Preparing for a fourth consecutive summer of severe drought, California residents also face growing concern and confusion over how the shrinking water supply affects their everyday lives. With new restrictions being placed on urban use and questions being raised about the farming industry’s total water consumption, Agricultural Council of California (Ag Council) is stepping up to address inaccuracies and provide vital information on behalf of its members, California’s food producers.
“It shouldn’t be green lawns versus green vegetables,” said Ag Council President Emily Rooney. “We are all in this together, and we want Californians to understand how the drought is affecting small family farms and the food supply by providing reliable, consistent information.”

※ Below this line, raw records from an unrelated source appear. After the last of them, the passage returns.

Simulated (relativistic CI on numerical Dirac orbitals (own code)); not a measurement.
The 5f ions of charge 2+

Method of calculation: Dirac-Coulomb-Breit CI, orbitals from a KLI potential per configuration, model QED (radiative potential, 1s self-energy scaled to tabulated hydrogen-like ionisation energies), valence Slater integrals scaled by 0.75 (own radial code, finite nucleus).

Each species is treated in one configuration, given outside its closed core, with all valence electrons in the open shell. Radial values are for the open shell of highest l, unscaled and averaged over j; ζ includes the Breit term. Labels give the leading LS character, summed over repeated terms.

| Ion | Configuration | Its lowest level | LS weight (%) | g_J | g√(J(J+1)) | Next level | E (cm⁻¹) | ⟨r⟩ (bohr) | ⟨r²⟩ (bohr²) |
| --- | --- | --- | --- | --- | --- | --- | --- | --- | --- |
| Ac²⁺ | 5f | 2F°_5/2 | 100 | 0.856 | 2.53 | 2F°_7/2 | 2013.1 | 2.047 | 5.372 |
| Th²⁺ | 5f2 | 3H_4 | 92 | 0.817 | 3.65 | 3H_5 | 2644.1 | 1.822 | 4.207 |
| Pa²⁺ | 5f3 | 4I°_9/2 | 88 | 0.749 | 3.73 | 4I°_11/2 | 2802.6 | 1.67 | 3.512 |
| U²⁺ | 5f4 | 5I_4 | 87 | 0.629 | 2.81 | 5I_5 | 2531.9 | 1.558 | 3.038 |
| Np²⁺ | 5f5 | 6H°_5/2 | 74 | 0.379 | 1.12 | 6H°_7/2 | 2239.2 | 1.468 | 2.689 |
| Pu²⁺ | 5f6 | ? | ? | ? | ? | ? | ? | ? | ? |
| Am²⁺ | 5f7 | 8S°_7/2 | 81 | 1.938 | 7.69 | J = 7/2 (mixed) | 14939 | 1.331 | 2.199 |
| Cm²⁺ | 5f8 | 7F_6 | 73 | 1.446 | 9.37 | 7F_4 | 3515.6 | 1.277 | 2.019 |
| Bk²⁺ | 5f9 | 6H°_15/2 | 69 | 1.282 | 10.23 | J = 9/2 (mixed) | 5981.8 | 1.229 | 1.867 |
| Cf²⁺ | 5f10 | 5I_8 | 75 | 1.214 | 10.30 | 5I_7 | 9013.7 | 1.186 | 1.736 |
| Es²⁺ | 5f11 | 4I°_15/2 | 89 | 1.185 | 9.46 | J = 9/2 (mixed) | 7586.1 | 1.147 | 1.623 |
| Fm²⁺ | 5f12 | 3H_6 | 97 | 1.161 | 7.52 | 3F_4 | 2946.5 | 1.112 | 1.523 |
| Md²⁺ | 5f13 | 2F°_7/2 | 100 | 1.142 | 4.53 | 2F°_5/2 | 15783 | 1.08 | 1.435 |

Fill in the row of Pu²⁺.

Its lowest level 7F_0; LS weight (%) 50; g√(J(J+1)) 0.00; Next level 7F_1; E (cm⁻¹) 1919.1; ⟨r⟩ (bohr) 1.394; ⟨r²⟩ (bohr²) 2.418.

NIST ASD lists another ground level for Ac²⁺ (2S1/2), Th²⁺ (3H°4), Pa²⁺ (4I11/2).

More than 41 percent of California’s irrigated farmlands have already received deep cuts. With lawmakers debating the curtailment of groundwater rights, some established as far back as 1914, the situation for food producers could become even direr. With 600,000 acres of farmland expected to be fallowed this year, a 30 percent increase over 2014, the existing water restrictions could result in over 23,000 farm-related jobs lost and a potential $5.7 billion economic hit this year. Last year, water restrictions caused over 17,000 farm-related jobs to be lost and cost the California economy $2.2 billion.
To curb additional losses, Rooney says farmers continue to do their part by increasing efficiency as they’ve done for years. “Conservation is nothing new to agriculture,” Rooney stated. “Farmers have been using technology to increase efficiency of water use for nearly 30 years.” Most farms now incorporate water-saving drip irrigation and plant crops that generate more value with less water.
These efficiency gains apply to individual farms and industry subsets alike. For example, despite a recent media focus on how much water they use, almond growers using advanced production practices have helped improve their water efficiency by 33 percent for every pound of almonds grown today. And almond growers aren’t alone. The water-footprint of a glass of milk is 65 percent smaller today than in 1944, and similar improvements may be seen in all sectors of California agriculture. California farmers are extraordinarily efficient with water, as crop production has risen 43 percent between 1967 and 2010 per acre foot. Today, one farmer can feed 155 people every day for a year as a result of new technologies and more efficient farming practices, compared to 19 people in 1940.
“In addition to farmers improving water efficiencies, agricultural water allocations have been cut significantly, and the cuts involve great repercussions for future generations of producers and our food supply,” said Rooney. On average, the water supply for California farmers from Redding to Bakersfield has been cut by 70 percent, and 44 percent of California’s farmland receive no surface water allocations at all in 2015. “Quite simply, farmers are already facing devastating cuts in the ongoing drought,” stated Rooney.
According to the California Department of Water Resources, agriculture accounts for 40.9 percent of California’s water source annually, not the previously reported 80 percent cited in the media, which excluded water use preserved for environmental purposes. “We know California residents understand the difference between taking shorter showers and risking our state legacy of fruits and vegetables,” said Rooney. “We just want to make sure they have the facts. On behalf of the small family farmers and large growers alike, we’re here to set the record straight. Misinformation doesn’t grow anything but frustration and hype.”